**Course number**: COMS E6998.001, Columbia
University**Instructors**:
Alekh Agarwal and
Alex Slivkins (Microsoft Research NYC)

**Schedule**: Wednesdays
4:10-6:40pm

**Location:**
404 International Affairs Building**.Office Hours**:
after each class, and online (see below).

**Q&A and announcements:**we use a Piazza site (sign up). We are

**not**using Courseworks.

**Contact:**bandits-fa17-instr@microsoft.com.

**Online office hours**

[Alekh] Fridays
10:30-11:30am by appointment.

[Alex] Mondays
11am-noon by appointment (over Skype).

Please send us an email [at least] the night before.

Please consider asking via Piazza first, for everyone to see a reply.

**Course
description**

This course covers several foundational topics in sequential decision making. We start with multi-armed bandits, and proceed to contextual bandits, a generalization motivated by several real-world applications. We cover the main algorithms, performance guarantees and lower bounds, along with applications in the industry. We also discuss “offline off-policy evaluation”: performance assessment techniques for real-world online systems. The remainder of the course concerns the more general problem of reinforcement learning, from small-state MDPs to recent extensions that handle large state spaces.

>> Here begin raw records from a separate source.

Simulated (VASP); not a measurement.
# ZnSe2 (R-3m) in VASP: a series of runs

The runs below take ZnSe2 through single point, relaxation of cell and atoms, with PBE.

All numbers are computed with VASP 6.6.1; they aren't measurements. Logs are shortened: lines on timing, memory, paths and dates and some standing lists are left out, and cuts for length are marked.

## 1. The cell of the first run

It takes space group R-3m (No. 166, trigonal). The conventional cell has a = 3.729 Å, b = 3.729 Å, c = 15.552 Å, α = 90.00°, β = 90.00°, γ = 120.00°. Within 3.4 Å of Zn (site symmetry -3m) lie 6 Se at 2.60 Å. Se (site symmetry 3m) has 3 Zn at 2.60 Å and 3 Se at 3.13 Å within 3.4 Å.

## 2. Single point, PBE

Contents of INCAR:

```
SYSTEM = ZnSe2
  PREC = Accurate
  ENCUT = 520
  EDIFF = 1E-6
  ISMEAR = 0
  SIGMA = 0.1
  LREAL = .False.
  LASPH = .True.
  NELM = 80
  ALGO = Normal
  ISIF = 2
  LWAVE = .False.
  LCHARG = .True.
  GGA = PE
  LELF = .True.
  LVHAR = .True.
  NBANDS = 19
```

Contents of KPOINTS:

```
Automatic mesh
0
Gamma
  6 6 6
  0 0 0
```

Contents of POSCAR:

*Throughout, the course will primarily focus on the
theoretical foundations, with some discussion of the practical aspects.*

**Prerequesites **

Exposure to algorithms and proofs at the level of an undergraduate algorithms course (CSOR 4231). Graduate ML course (COMS 4771) or current enrollment therein. If you do not meet these, please email the instructors.

**Coursework and assessment**

A final project, letter grade. The project will involve a mix of reading, coding, and/or original research on a course-related topic of your choice.

**Tentative topics**

- Fundamental algorithms for multi-armed bandits:
- IID rewards: UCB1, Successive Elimination
- adversarial rewards: multiplicative weights, follow-the-leader, EXP3/EXP4
- Bayesian/IID rewards: Thompson Sampling

- Advanced topics in multi-armed bandits (*)
- Lower bounds
- structured action spaces (e.g., Lipschitz, linear, combinatorial)
- global constraints ("bandits with knapsacks")
- connections to game theory and mechanism design

- Contextual Bandits (CB)
- CB with classification oracle: Epsilon-greedy, "Taming the Monster"
- CB with linear rewards: LinUCB
- Off-Policy Evaluation

- Reinforcement Learning
- MDPs, Value functions, Value Iteration, Q-Learning
- R-MAX, lower bounds
- Bellman Rank and resulting algorithm

**Resources**

Some of the lectures will be based on chapters from this book draft. For the rest, reading and/or lecture notes will be provided.

Some resources on course-related topics are listed below:

- A survey on (non-Bayesian) bandits by Sebastien Bubeck and Nicolo Cesa-Bianchi (2012).
- Prediction, Learning, and Games: a book by Nicolo Cesa-Bianchi and Gabor Lugosi (2006).
- (Brief) lectures on bandit theory by Sebastien Bubeck: part 1 and part 2 (Spring'16).
- A survey
on concentration inequalities by Fan Chung
and Linyuan Lu (2010)

Another survey on concentration inequalities by Colin McDiarmid (1998).

**Concurrent and upcoming courses at Columbia**

- Daniel Russo is teaching a course on dynamic optimization and reinforcement learning in Fall'17 (in the Business School).
- Shipra Agrawal will be teaching a course on reinforcement learning in Spring'18 (in the IEOR department).

Our course focuses more heavily on contextual bandits and off-policy evaluation than either of these, and is complimentary to these other offerings.

**Recent courses with closely related content**

- Shipra Agrawal, Learning and Optimization for Sequential Decision Making, Columbia University, IEOR dept, Spring 2016.
- Alex Slivkins, Bandits, Experts, and Games, University of Maryland, Computer Science Department, Fall 2016.
- Csaba Szepesvari and Tor Lattimore, Bandit Algorithms, University of Alberta (Fall 2016) and Indiana University(Spring 2017).